All of our testing and calibration takes place in a “dark cave” – no light except for the projector. I went through the pre-sets with Planet Earth and decided Theater Black 1 offered the best overall picture. Black levels were good but contrast ratio left something to be desired. Colors in Super Speedway were good, if a little soft. The greens and blues lacked the realism I’ve come to expect with Epson Home Cinema projectors. Blacks and subtle hues in Baraka were good, but lacking contrast, particularly in the hot spring with the Japanese Snow Monkeys. The factory settings made this scene look flat.

Time to tweak. Press the menu button and…

Odd – a small, rainbow offset on the vertical elements of the menu interface, clearly visible to the eye at 12 feet or so. Getting closer, it stabilized and looked like this –

Epson 8100 menu interface
Red Green and Purple Chromatic Aberration on the Epson 8100’s Menu Interface

This required further investigation. First up was 1080P Overscan test pattern, a crosshatch and chevron pattern used to determine active picture area and geometry, again, fed to the 8100 via HDMI. Similar results. A 1080P Focus pattern, with lots of small, recurring geometric shapes, showed similar color offsets, with a further complication – soft focus in the lower left and upper right portion of the image. Ouch.

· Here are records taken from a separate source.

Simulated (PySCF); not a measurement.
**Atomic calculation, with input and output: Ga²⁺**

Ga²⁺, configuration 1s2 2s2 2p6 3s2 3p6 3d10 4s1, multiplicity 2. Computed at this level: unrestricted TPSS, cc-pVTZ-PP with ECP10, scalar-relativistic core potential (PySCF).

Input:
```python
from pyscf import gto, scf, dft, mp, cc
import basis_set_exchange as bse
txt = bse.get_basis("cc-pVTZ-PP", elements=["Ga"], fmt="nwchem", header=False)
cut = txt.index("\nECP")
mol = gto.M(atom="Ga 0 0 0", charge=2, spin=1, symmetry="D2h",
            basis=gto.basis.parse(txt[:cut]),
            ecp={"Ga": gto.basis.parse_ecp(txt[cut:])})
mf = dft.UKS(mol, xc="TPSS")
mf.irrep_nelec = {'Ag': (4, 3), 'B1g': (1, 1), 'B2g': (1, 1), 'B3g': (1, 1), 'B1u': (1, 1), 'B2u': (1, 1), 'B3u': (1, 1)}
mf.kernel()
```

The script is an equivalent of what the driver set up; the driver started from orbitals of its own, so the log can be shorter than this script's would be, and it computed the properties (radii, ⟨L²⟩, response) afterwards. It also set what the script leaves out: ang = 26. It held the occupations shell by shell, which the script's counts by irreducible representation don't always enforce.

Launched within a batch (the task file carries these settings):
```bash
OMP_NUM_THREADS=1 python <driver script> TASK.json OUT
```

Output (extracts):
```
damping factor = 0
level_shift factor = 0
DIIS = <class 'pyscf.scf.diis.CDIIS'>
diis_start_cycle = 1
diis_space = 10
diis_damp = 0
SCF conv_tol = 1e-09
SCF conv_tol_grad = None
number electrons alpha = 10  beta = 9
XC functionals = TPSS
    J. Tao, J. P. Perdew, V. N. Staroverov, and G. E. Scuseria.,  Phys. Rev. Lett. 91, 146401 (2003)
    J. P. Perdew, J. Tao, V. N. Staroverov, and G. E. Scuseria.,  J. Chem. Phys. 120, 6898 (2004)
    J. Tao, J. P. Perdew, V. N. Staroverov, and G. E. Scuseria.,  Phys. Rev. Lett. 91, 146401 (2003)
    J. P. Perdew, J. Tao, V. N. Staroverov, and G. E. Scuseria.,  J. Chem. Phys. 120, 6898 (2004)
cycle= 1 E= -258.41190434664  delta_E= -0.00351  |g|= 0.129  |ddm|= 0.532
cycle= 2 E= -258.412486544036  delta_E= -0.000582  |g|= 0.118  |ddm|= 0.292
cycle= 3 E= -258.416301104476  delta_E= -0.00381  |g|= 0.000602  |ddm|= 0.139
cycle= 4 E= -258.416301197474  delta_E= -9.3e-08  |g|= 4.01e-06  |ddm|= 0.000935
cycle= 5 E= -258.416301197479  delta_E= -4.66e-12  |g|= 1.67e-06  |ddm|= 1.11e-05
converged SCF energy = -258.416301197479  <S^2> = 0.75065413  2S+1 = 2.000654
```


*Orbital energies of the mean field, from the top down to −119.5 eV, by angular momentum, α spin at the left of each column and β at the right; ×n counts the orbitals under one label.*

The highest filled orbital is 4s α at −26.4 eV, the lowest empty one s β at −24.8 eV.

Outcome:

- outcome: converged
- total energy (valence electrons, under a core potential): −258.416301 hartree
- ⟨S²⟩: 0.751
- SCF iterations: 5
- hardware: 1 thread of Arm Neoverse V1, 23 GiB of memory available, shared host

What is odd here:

Geek speak for all this is “Chromatic Aberration”, or, “color deviation”, which doesn’t really tell you a lot. Three red/green/blue sub-pixels are required to make up a pixel of a single hue. For whatever reason, these sub-pixels appear to be out of alignment. We counted 3 pixels horizontal shift on screen left, and one pixel vertical shift screen right. At times it looked like a optical misalignment, at other times, as in the picture above, it looked like a RGB CMY processing problem. This could be cross talk in the LCD panels, a prism problem, an LCD panel alignment problem, a processing problem, or a combination of all of the above.

On their own the spotty focus and pixel offsets are relatively minor problems that went completely unnoticed until I brought up the menu. Taken together I’m not so sure these are minor issues. The focus and overscan patterns you probably don’t have access to, but don’t worry about it. Chances are you’ll never see these color shifts (which are examined in more detail in the Epson 8100 Complete Review) while you’re watching a movie or playing a game. I’m not sure how big a problem this will become. It might be particular to our test unit. On the other hand, if this is a lens or prism assembly problem I expect that we’ll see it on virtually every Epson projector. We’re hoping this isn’t a repeat of the convergence problems Epson had with the 1080UB.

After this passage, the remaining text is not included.